Hefnawi

Intro to Disco: an Erlang/Python MapReduce

Disco Project

Prologue

This post is my take on reviving an old project (the last commit was 3 years ago) born around 20072008 at Nokia Research Center and written in Erlang. What was exciting for me is the fact that Disco project is capable of running Python MapReduce Jobs against an Erlang core, how awesome is that! — Erlang is a synonym for parallel processing and high availability.

I successfully built it though and ran a 250M records dataset which is 10GB+ in size using a Python MapReduce job that finished in 28 minutes (improved from 44 minutes) using a cluster of 3 EC2 free-tier t2.micro instances. Imagine if not using a MapReduce approach, this could take days to process. The data pre-processing was done using C++17 as it ran much faster than its Python counterpart (Benchmarking is for a later post). Comparison screenshots below:

Processing Time 1Processing Time 2

It felt like wreck diving, just phenomenal. I also started learning Erlang and I would be documenting my attempts in making Disco Project rise again. Interested? Get in touch! 😄

A Little History

The Disco Project was initiated by Ville Tuulos (Erlang Hacker at Nokia Research) who started building Disco in 2007.

Disco is an Erlang / Python implementation of the Map/Reduce framework for distributed computing. Disco was used by Nokia and others for quick prototyping of data-intensive software, using hundreds of gigabytes of real-world data.

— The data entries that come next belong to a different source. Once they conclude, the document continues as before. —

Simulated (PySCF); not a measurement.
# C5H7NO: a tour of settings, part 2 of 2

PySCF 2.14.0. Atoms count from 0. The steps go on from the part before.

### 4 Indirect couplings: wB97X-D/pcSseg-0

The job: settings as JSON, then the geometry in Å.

But, no active development any more, what happened? I have no idea, some users suggested upgrades to the latest Erlang version and also some PRs for Python 3 upgrades, but no one is currently actively working on it as far as I know.


The Disco Project

Installing Disco

Prerequisites

I faced all kinds of issues while installing Disco on an Ubuntu EC2 instance on AWS. The latest Erlang version didn’t work out of the box. So basically these are the prerequisites stated in the Disco project documentation:

  • SSH daemon and client
  • Erlang/OTP R14A or newer
  • Python 2.6.6 or newer, or Python 3.2 or newer

Come on Erlang/OTP R14A? The latest release at the time of this writing is Erlang/OTP 22, which is indicated as a major release by the Erlang website.

I did some research and was able to install a Debian package for Erlang/OTP R16B02 using the following commands on an Ubuntu 18.04 system,

First install some dependencies for Disco, including Python and making the default Python binary point to Python 2 (I didn’t get the Disco project from Github to work with Python 3, might try to upgrade it later):

sudo apt update
sudo apt-get -y install make dpkg-dev debhelper
sudo apt-get -y install libinline-python-perl python libcmph-dev python-dev
sudo update-alternatives --install /usr/bin/python python /usr/bin/python2 10
sudo apt-get -y install python-pycurl

Building Disco

Download the Erlang Debian package and install the Erlang/OTP R16B02:

wget https://packages.erlang-solutions.com/erlang-solutions_1.0_all.deb
sudo dpkg -i erlang-solutions_1.0_all.deb
sudo apt-get update
sudo apt-get -y install esl-erlang=1:16.b.2.basho10

Now let’s clone the Disco Project from Github and start building it:

git clone git://github.com/discoproject/disco.git
cd disco
make
sudo make install
# install Python libraries
cd lib
sudo python setup.py install
cd ..

Note: If you decide you want to use DiscoDB (more on that later), then you can install it using these commands:

sudo make install-discodb

Or if the above doesn’t work try building it using Python instead:

cd contrib/discodb
python setup.py build

Now you should have working Disco Project binaries on your system.

Of course, Disco must be installed on all nodes in the cluster, in my case I just created an AMI image from the master node on Amazon’s EC2 and then launched new instances for the slave nodes using the same Amazon EC2 image so that I do not repeat the installation process.


Setup the Cluster

AWS EC2 Cluster in Action

I will be using an AWS EC2 instances for the Disco cluster, with one master node and 3 worker nodes. Of course, you can use a virtual machine or any other method for deploying the clusters to your liking.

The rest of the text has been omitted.